Asteroids Could Be 'Stepping Stones' to Mars

One of President Obama's key space policy objectives is the Asteroid Redirect Mission (ARM), which aims to nudge an asteroid into lunar orbit for accessible study. But according to MIT planetary scientist Richard Binzel, missions that use asteroids as interplanetary "stepping stones" pack a more powerful scientific punch than ARM, not to mention the fact they could enable a manned Martian mission.

"I am advocating for something called the 'Flexible Path' that was most clearly defined in a 2009 Presidential report," Binzel told me. The Flexible Path idea was to gradually develop heavy rocket and deep space infrastructure with progressively more ambitious manned missions—from lunar orbits, to Lagrangian points, and finally to asteroids. "That idea was lost when ARM was proposed," said Binzel.

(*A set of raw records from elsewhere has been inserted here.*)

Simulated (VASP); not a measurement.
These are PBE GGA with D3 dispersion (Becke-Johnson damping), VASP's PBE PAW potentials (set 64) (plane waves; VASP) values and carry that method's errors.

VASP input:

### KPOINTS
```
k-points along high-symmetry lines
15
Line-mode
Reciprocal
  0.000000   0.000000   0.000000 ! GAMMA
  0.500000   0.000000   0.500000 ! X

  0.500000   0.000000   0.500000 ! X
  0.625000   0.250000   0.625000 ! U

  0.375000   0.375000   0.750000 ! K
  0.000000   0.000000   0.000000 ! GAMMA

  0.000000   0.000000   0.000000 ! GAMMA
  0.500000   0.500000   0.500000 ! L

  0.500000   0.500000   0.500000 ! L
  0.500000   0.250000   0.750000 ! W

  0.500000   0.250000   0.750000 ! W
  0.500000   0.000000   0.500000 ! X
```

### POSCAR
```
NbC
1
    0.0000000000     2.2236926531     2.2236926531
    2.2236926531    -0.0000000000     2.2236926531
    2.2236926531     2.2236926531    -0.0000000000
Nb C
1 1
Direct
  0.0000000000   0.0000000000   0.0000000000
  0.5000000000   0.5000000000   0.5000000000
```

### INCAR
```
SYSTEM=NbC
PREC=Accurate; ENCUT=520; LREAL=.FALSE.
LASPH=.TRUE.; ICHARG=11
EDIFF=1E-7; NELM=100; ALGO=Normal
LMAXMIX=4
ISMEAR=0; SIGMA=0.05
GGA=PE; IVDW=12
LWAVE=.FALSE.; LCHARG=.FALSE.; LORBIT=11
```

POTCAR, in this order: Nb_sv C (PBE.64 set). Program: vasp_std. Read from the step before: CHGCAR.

Binzel outlined for returning to this mission structurein a comment piece called "Find asteroids to get to Mars," published today in Nature. The plan's first priority is revamping asteroid survey networks like NASA's Near-Earth Objects program, which was recently revealed to be seriously behind schedule in cataloguing near-Earth asteroids.

Surveys "will find targets and destinations that are available for all concepts whether it is retrieval, human exploration, hazard assessment, or eventual future resources," Binzel said, calling them "a win-win-win for all aspects."

The development of a more comprehensive catalogue of near-Earth asteroids would make asteroid retrieval plans somewhat redundant. As Binzel writes, "Why retrieve an asteroid when we can wait for one to come near us?" He also notes that the asteroids that are optimal for exploration are often the same ones that may pose an impact threat, so it's well worth knowing where they are regardless.

The exploration of these asteroids would be cumulative, beginning with one target candidate that would allow space agencies to gain a foothold with other nearby objects. "I view a series of missions that go to one asteroid and come back," Binzel told me.

"Each mission is a little farther, a little longer," he said. "Then, we know that Mars is in our grasp."

These missions could be initially robotic, then eventually evolve into manned exploration. But either way, they would require significantly less complicated hardware than lunar or Martian exploration, given that no landing gear would be necessary.

"The minuscule gravity of an asteroid effectively means an asteroid is 'zero g,'" explained Binzel. "You can't land, only float alongside, kind of like a scuba diver floats above the ocean floor as they swim above."

"Zero gravity means that it takes no extra fuel to depart and head home," he added. "That makes asteroids very easy destinations in terms of how much rocket fuel you need."

If the 'flexible paths' idea was sufficiently supported, Binzel thinks the first explorers could be launched in the 2020s, with a budget comparable to NASA's New Frontiers program (under $800 million per mission). The most exciting objective would be to map out a trail of asteroid-sized breadcrumbs leading to Mars. But the missions could also learn how to deflect hazardous objects from impacting Earth, or develop mining technology to extract their resources.

That last point has huge implications for the future of manned spaceflight. "Speaking of 2050 and beyond," said Binzel, "if we begin to learn how to extract water from these asteroids and use them to support astronauts in space, then we can have much longer sustained spaceflights that become less dependent on Earth."

The idea of following a trail of asteroids to another planet is undeniably enticing, and harkens back to the early days of oceanic travel, when remote islands and archipelagos sustained expeditions to new continents. Maybe the key to planning humanity's first Martian journey is to find some choice rest stops along the road.